The final report of a three-year study of the Rough Creek Graben has just been published by the Kentucky Geological Survey at the University of Kentucky. The graben is a deeply buried geologic trench or basin bounded by faults that extends from central Kentucky to southernmost Illinois. This study analyzed this crustal feature and the surrounding area, from the Nashville region up to the southern portions of Illinois and Indiana, for a total area of 67,311 square miles.
One of the goals of the project was to evaluate the possibility that there might be oil or gas resources in the deep geologic formations, particularly the Eau Claire Formation. This is why a dozen exploration companies, as well as the Kentucky Cabinet for Energy and Environment Cabinet, helped to fund the project.
"Unfortunately, we couldn’t confirm that there are oil and gas resources in the graben," says the principal investigator of the project, John Hickman, of the KGS Energy and Minerals Section. "We did identify four areas in the graben where geologic structures could theoretically trap oil or gas. But we can’t actually prove they are there without drilling additional wells."
The project succeeded, however, by taking a major step forward in understanding the geologic structure of the Rough Creek Graben and its surrounding region, according to Hickman. He gathered existing information from more than 1,700 wells in the region, analyzed samples stored in the KGS Well Sample and Core Library, interpreted more than 900 miles of reflection-seismic data, and incorporated data from other KGS research projects where possible. The results of his research are compiled in the new publication, "The Rough Creek Graben Consortium Final Report&" (Contract Report 55, Series XII, 2014).
"Before the project began, we noticed that there were data about the graben from drilling operations and research in the region,&" Hickman says. “But no one had done a cohesive analysis and interpretation of the data. We had more data than knowledge before the project. We hope we've reversed that, now that the project is complete."
His work, for instance, improved the understanding of the Eau Claire Formation in the region. "There is no outcrop of the Eau Claire in the region; it’s buried 7,300 to 16,000 feet deep, making it tough to gather reliable information on it. So, in my opinion, this project has increased our knowledge of the deep geology of the western part of the state." It also provided a better regional understanding of the continental plate beneath North America.

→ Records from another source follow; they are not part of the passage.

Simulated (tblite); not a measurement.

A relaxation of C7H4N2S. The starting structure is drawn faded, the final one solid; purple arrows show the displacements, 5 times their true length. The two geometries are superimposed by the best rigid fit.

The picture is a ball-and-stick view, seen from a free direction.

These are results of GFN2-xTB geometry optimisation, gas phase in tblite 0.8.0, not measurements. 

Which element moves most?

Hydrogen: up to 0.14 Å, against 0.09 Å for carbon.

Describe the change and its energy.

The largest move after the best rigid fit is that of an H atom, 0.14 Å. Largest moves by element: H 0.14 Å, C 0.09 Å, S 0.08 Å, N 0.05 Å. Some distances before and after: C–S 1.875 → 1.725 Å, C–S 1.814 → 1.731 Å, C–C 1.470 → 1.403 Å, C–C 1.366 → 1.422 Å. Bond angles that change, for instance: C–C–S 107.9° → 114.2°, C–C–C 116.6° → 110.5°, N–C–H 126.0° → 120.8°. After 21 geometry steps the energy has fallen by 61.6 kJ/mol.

"The Rough Creek Graben Consortium Final Report" can be found at http://kgs.uky.edu/kgsweb/olops/pub/kgs/CNR55_12/CNR55_12.pdf.
Subsurface structure of the Eau Claire Formation across the Rough Creek Graben.
Warm colors (darker reds) indicate increasing depth (up to 14,000 feet below sea level).
Major fault zones are indicated by bold red lines,
and seismic profile data are represented by bold gray lines.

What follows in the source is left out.